Exchange-traded funds that track NASA-linked holdings typically include major defense and aerospace contractors alongside emerging space technology firms. These funds have become a straightforward way for individuals to build a diversified portfolio without picking individual stocks, which can be volatile in the aerospace sector.

Which Companies Dominate NASA-Focused ETFs

The largest NASA ETF holdings in 2026 feature a mix of established players and newer entrants. Boeing, the legacy aerospace giant, remains a core position in most space-focused funds, though its position has evolved as the company continues work on crew capsule systems and lunar module components. Lockheed Martin holds significant weight, supplying guidance systems, propulsion hardware, and other critical subsystems for multiple Artemis missions.

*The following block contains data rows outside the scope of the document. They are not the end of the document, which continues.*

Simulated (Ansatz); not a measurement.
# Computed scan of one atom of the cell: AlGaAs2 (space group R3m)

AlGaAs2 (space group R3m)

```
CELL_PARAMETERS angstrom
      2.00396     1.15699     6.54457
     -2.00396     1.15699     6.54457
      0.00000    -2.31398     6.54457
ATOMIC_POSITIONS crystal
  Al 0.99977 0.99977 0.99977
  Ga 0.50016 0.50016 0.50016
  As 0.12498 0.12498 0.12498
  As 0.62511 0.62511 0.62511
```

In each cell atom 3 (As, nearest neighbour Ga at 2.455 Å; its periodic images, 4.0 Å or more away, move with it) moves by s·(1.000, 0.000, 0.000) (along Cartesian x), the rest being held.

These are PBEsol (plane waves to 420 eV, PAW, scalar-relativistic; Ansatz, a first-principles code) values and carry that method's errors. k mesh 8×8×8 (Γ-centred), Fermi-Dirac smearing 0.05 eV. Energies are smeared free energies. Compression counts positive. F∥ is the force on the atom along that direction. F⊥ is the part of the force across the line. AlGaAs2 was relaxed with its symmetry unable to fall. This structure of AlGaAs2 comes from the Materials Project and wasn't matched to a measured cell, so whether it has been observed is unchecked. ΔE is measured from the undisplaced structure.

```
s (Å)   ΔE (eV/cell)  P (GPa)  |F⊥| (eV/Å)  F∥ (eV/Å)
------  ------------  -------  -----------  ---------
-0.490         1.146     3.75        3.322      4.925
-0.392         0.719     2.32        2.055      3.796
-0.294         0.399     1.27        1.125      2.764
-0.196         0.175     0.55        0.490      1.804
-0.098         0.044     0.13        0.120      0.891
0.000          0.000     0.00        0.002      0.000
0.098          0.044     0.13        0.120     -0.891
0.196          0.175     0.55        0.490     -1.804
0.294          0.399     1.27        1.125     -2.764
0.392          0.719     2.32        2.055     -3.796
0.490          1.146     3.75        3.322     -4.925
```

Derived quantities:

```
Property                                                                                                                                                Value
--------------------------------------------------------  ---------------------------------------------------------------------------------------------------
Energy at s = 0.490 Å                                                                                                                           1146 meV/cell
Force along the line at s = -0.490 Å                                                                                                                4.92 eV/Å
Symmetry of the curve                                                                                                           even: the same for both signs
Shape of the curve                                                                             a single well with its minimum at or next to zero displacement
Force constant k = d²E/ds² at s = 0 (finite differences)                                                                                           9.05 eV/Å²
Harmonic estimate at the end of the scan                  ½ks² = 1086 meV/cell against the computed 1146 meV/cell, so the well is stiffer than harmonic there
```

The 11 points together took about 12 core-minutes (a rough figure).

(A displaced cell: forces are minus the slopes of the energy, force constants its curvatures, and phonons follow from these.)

Smaller but strategically important companies also appear prominently:

  • Northrop Grumman, a prime contractor for rocket motors and space infrastructure
  • Axiom Space, providing commercial modules for orbital stations
  • Relativity Space, specializing in 3D-printed rockets
  • Intuitive Machines, delivering lunar cargo delivery services
  • Maxar Technologies, manufacturing satellites and ground systems

"The composition of space-focused ETFs has shifted significantly over the past two years," says Michael Chen, aerospace analyst at Orbital Research Partners. "You're seeing more exposure to companies with direct NASA contracts rather than pure defense contractors, reflecting how the agency has moved toward public-private partnerships."

Understanding the Investment Thesis

Investors backing aerospace stocks through ETFs cite several converging factors driving demand for space infrastructure in 2026. NASA's renewed Moon-landing timeline, scheduled Artemis missions, and the agency's commitment to building a lunar Gateway station all require sustained hardware procurement. These long-term government contracts provide revenue stability that appeals to fund managers seeking less volatile exposure than individual company equity.

The commercial sector also plays a role. Companies like SpaceX, while private, catalyzed competition that benefits publicly traded firms winning NASA contracts. Satellite constellation operators need launch capacity, ground stations, and insurance products, creating downstream opportunities across the supply chain.

"NASA's annual budget allocation to exploration has remained robust through 2026, which underpins the entire thesis," notes Dr. Patricia Hernandez, senior portfolio manager at Celestial Capital Advisors. "When you own an NASA ETF, you're essentially betting on Congressional commitment to space spending, which has shown bipartisan support."

Performance and Risk Considerations

Year-to-date performance for space-sector ETFs in 2026 has tracked mixed signals. Supply chain disruptions that plagued aerospace through 2025 have eased, allowing some contractors to ramp production on long-delayed components. However, inflation in skilled labor and raw materials continues to pressure margins at manufacturers dependent on government cost-plus contracts.

Key risks to consider when evaluating investment in space industry ETFs include political uncertainty around budget cycles, technical failures on high-profile missions, and consolidation pressure that could reduce the number of eligible holdings. A single accident during Artemis missions could temporarily depress valuations across the sector, as occurred during previous launch delays.

Regulatory changes also loom. The Federal Communications Commission's ongoing review of spectrum allocation for satellite operators and potential new export controls on advanced propulsion technology could reshape competitive dynamics by late 2026.

Most space-focused ETFs charge expense ratios between 0.45 and 0.75 percent annually, competitive with broader technology and defense sector funds. A few niche funds focusing exclusively on space companies run higher fees due to smaller asset bases and more active management.

The diversity of holdings within a single fund matters significantly. Funds that concentrate heavily on one or two mega-cap contractors carry higher single-company risk, while those maintaining broader exposure across rocket manufacturers, satellite operators, and component suppliers tend to weather individual company volatility more effectively.

As of May 2026, the total assets under management in space-specific ETFs have grown to approximately $4.2 billion, up from $2.8 billion at the start of 2025. This growth reflects both new inflows and appreciation of existing holdings as Artemis mission milestones advance and commercial partnerships yield revenue.